By Raisa Bruner
June 27, 2016

Warning: This post contains spoilers for the sixth season of Game of Thrones.

Over the course of Game of Thrones’ six seasons, Sansa Stark has moved from pawn and victim to major player in the game, taking control of her destiny to escape Ramsay Bolton’s sadistic grip and rally the Knights of the Vale to rescue Jon Snow and his Northern forces when they needed it most. She’s a survivor with a strategic mind — no longer just a young girl who dreams of being a princess.

So what’s next for Sansa, now that Winterfell is hers once more? Two illuminating conversations with her male counterpoints shed some light on the choices of the new Lady of Winterfell.

First, Sansa and Jon take a moment, as snow falls on the ramparts, to reaffirm the mistakes they’ve made — and their need to trust each other. In an interview clip from HBO, actress Sophie Turner notes that there’s always been tension between Sansa and Jon, thanks to her mother Catelyn Stark’s dislike of the boy she believed to be a symbol of her husband’s infidelity (which, we now know, is false).

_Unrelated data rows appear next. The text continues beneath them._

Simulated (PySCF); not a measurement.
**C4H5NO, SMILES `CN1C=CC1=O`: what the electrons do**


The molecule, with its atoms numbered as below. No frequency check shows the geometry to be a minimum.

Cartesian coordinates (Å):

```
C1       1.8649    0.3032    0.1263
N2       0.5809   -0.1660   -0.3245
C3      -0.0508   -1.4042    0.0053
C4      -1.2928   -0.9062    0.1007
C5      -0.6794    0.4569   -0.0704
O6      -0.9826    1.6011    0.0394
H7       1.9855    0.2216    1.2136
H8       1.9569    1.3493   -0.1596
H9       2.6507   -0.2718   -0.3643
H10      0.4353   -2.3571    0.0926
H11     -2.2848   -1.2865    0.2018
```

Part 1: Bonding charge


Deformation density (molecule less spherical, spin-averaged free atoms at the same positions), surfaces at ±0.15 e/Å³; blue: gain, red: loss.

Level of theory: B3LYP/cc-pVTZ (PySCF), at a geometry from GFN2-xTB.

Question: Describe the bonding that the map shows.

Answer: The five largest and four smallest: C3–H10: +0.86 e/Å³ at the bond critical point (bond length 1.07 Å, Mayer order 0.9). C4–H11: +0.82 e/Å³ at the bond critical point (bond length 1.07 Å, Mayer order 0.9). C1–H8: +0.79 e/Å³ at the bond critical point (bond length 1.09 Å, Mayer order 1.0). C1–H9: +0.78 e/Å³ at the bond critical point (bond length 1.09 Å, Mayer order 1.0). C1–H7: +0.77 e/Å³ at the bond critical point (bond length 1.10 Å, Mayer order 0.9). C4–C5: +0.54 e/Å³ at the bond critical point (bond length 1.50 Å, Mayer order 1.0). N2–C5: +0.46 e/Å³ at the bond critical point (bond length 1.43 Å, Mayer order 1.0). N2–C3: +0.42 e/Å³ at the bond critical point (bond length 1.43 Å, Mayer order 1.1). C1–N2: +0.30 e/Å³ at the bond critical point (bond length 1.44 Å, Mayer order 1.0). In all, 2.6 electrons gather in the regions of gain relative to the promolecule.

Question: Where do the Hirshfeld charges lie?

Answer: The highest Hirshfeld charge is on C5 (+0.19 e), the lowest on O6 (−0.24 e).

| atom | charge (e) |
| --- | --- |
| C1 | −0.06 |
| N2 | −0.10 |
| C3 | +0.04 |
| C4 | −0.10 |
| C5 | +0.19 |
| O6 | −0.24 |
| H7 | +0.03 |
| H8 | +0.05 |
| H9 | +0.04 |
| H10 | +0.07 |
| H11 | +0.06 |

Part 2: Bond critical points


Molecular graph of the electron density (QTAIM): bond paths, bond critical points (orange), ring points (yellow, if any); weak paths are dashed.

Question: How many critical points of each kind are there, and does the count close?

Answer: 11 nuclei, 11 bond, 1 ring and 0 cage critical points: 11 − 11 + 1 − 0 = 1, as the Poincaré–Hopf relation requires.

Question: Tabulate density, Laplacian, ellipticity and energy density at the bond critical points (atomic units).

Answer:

“We can’t fight a war amongst ourselves. We have so many enemies now,” Jon tells Sansa. But although the moment is tender, it also foreshadows a bigger problem in their relationship. Snow, who has never had to play delicate political games Sansa excels at, continues to underestimate her power — instead just seeing her as a little sister, not a cunning politician in her own right, with her own ambitions.

“I think Jon is oblivious. He hasn’t actually learned his lesson from trying to pay attention to what she’s feeling. He says he has, but he’s asking her to trust him. He’s not listening and watching and observing her,” Kit Harington says of his character’s shortcomings. That could especially be a problem when we consider Sansa’s subsequent conversation with Littlefinger.

Sansa is alone in the godswood when Lord Baelish finds her. The scene echoes a pivotal moment in the pilot episode between Ned and Catelyn Stark, when Catelyn comes to tell Ned that his friend Jon Arryn has died (which is Littlefinger’s doing, as it happens). That death is what ultimately sets the series in motion, as Ned is thrown back into the path of Robert Baratheon and the Lannisters.

The conversation between Sansa and Littlefinger is, similarly, centered on a journey back down to King’s Landing. But this time it’s Littlefinger who’s seeking the Iron Throne — with, he hopes, Sansa at his side.

“That’s a pretty picture,” she says smoothly, rebuffing his declaration of love and seeming to confirm her lack of interest in returning to King’s Landing, leaving Littlefinger in the lurch. But not so fast: later in the episode, as the Northern bannermen all rally around Jon Snow and proclaim him King in the North, Sansa’s smile falters in the midst of celebration as she and Littlefinger share a look. In many ways, she is responsible for bringing Jon back to Winterfell and setting him up for victory. But there’s no credit given her — by Jon, or by any of the Northerners assembled in the hall — and, suddenly, Littlefinger’s offer might be looking rather more appealing. Will she be satisfied to sit in Jon’s shadow? At any rate, Lord Baelish has reminded her that there’s more to Westeros than Winterfell, and it’s all within her reach.

Sansa’s had a taste of true power. It’s unlikely that she’ll forget it. Jon Snow had better not forget it, either.